Millennium Post

Cause for concern, not celebration

The home ministry and the Central Reserve Police Force (CRPF) may be busy congratulating themselves over their ‘victory’ this time round in Chhattisgarh. They had mounted what is being described as the ‘biggest encounter’ against Maoists. According to the records released by the authorities concerned — although differing versions of the incident and indentities, if we go by the various reports that various newspapers carried — the attack were carried out in at least two different places — Sarkeguda in Bijapur and Jagargunda in Sukma — killing at least 19.  

But the villagers have a different story to tell. Immediately after the killings, the villagers gathered around the lined up bodies, protesting against the ‘fake’ encounter. They claim innocent people, including children were also killed. They do have a cause to complain. As per one of the reports, of the 17 killed in Sarkeguda, only two were apparently marked as naxalites. That is a lot of civilian deaths to get at two.

And as usual, confusion prevails. On the one hand, you get to hear about the preparation in detail — about how the forces were even prepared against mosquitoes, which could have easily put a dampener on the stealth. But on the other hand, home minister P Chidambaram had apparently mentioned names that were not on the list issued by the forces of those killed. There is also confusion regarding the mastermind of the 2007 Dantewada jailbreak. One of those killed in Sarkeguda, Madkam Suresh, is being referred to as the mastermind of the incident, but the case records suggest otherwise.

Meanwhile, the officials, are obviously happy that things did not turn out the April 2010 way, considered one of the deadliest attacks of Maoists on the Indian security forces. On 6 April 2010, 80 CRPF officers and a local police group were conducting a domination exercise in the Bastar tribal region in Chhattisgarh, when they were ambushed by the Maoists. It resulted in the death of 76 CRPF officers.  This time round, the team was prepared. Only six from the team were reportedly hurt. ‘Operation Silger’ — apparently materialised with the help of Salwa Judum sources, despite heavy criticisms against it for violating human rights and, what’s more, despite Supreme Court’s decision on 5 July  2011 that it is illegal and unconstitutional — has obviously been planned meticulously, including the politically correct sound-bytes: ‘the first fire came from Maoists’; ‘if any maoist sympathiser got caught in the crossfire, what can we do?’  
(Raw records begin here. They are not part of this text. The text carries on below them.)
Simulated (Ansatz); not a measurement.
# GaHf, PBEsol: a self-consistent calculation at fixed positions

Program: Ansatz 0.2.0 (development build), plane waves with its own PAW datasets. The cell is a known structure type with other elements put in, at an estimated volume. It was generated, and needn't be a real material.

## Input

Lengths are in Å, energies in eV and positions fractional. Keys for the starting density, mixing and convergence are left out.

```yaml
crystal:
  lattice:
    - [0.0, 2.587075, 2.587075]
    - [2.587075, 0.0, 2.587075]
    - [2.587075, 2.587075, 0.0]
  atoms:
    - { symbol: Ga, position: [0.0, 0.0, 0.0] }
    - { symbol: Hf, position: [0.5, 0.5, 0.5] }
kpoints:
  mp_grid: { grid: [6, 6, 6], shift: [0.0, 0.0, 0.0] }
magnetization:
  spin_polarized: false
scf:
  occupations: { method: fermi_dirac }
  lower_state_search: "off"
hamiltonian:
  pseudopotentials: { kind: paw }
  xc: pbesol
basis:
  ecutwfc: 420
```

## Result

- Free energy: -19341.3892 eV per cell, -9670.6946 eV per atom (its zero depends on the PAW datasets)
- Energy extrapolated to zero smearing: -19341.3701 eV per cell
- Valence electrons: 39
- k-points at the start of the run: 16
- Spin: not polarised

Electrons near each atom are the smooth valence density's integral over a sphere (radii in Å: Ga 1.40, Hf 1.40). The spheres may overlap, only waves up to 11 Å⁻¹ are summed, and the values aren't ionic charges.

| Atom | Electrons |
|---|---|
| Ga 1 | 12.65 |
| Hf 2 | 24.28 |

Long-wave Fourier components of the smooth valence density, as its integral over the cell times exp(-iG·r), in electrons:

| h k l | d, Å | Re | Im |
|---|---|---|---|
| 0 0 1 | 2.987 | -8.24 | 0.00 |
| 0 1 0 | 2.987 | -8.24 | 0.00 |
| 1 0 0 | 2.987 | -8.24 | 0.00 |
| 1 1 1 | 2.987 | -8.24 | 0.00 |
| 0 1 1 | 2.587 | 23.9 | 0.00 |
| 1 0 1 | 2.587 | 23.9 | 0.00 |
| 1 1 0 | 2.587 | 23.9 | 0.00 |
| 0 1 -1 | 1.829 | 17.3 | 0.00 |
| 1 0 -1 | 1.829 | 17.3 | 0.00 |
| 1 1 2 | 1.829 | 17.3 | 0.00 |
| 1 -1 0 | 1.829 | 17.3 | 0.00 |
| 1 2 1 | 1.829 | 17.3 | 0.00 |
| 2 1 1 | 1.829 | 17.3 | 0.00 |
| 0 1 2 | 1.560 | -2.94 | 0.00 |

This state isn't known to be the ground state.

Is it possible that the authorities decided to ignore the threat to civilian lives to get their hand on a few elusive Maoists? If so, should we look the other way and let them get away with that? Isn’t the family of the 15-year-old Kumari Kaka, one of  the victim, entitled to an answer – leave alone justice? Most importantly, should we be celebrating the death of our own people – whichever side of the fence they were?